Why We Should Go Paperless at Chess Tournaments
Dear Chess Organizers, Arbiters and yes—Players too,
After a recent Sunday’s event, I came to a conclusion: We should all move toward paperless tournaments.
Let me tell you what happened.
I was part of the chess team from the Mechanics’ Institute Chess Club, and in partnership with the Civic Center District, we held a chess event at UN Plaza in San Francisco.
It’s a fun, energetic place in the heart of the city — right across from the farmer’s market, with tons of people walking by. We planned a scholastic tournament with a maximum of 60 players, using a 4-round G/30;d5 time control (yes, delay is common in the U.S… don’t get me started!).
As arbiters, we’re so used to relying on our pairing software — print the pairings, post them, players find their spots, and off we go. But what if you have no power outlets and no printer?
That’s exactly what we faced. And it turned out to be the perfect opportunity to show the world (well, at least the local community!) that we don’t need paper to run a tournament.
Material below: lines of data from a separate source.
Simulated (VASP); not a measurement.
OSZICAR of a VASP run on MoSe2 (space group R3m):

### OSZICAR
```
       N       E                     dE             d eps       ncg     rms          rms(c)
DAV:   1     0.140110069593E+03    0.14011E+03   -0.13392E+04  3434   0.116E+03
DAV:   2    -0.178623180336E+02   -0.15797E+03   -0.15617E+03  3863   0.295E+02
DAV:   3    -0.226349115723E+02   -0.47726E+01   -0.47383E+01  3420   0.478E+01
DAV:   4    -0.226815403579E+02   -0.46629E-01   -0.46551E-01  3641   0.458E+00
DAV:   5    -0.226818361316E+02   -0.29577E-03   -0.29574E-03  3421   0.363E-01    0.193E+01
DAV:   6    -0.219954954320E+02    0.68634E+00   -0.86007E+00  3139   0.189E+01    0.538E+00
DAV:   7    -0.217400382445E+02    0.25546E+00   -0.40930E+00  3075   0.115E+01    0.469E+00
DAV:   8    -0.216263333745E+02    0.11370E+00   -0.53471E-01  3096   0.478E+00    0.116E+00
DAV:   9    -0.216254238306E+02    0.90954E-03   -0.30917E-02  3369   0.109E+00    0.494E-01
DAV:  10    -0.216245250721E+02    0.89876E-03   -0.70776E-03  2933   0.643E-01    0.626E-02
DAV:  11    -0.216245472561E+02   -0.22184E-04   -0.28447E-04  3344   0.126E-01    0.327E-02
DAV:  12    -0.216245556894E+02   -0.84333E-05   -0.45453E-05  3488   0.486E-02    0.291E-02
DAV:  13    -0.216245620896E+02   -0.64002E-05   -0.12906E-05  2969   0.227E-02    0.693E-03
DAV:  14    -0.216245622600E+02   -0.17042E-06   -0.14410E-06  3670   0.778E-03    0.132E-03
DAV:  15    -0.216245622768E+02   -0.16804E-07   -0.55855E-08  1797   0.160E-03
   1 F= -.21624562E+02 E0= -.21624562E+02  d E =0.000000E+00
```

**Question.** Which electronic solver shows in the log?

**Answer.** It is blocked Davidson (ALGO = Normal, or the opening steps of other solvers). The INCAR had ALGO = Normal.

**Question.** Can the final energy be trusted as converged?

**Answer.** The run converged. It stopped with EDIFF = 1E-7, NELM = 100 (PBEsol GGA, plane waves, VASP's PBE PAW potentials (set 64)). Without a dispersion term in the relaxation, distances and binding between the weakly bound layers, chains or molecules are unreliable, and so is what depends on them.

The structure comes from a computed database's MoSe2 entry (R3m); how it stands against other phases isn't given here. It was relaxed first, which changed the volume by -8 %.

No printed pairings. No result slips. Just clean, digital information!
How to Run a Paperless Chess Event
1. Create a private Google Sheet
This is your working document for pairings, standings, and results.
2. Create a public Google Sheet
Use IMPORTRANGE to mirror data from your private sheet to this public one. Why? Because if many people are viewing the same sheet you're editing, it can become slow or inaccessible — so it’s best to separate the two.
3. Share the public sheet
Send the link to participants in your pre-event welcome email, the morning-of reminder, or display a QR code at the venue.
4. Post pairings and standings in real time
Do this on your private sheet, and tell participants to refresh the public sheet to view the latest updates.
5. Collecting Results:
- For scholastic tournaments: I have players report results directly to me. This lets me confirm they sat on the correct side, played the right opponent, and agree on the outcome.
- For open tournaments: I either give players edit access to input results themselves, or continue collecting them manually.
6. Pro Tip:
Duplicate your pairing/results sheet after each round to maintain a record of every round’s data.
This isn’t rocket science — honestly, my kids could probably do this! So why don’t we see more paperless tournaments?
What are your thoughts?
Let’s keep pushing forward and changing old habits.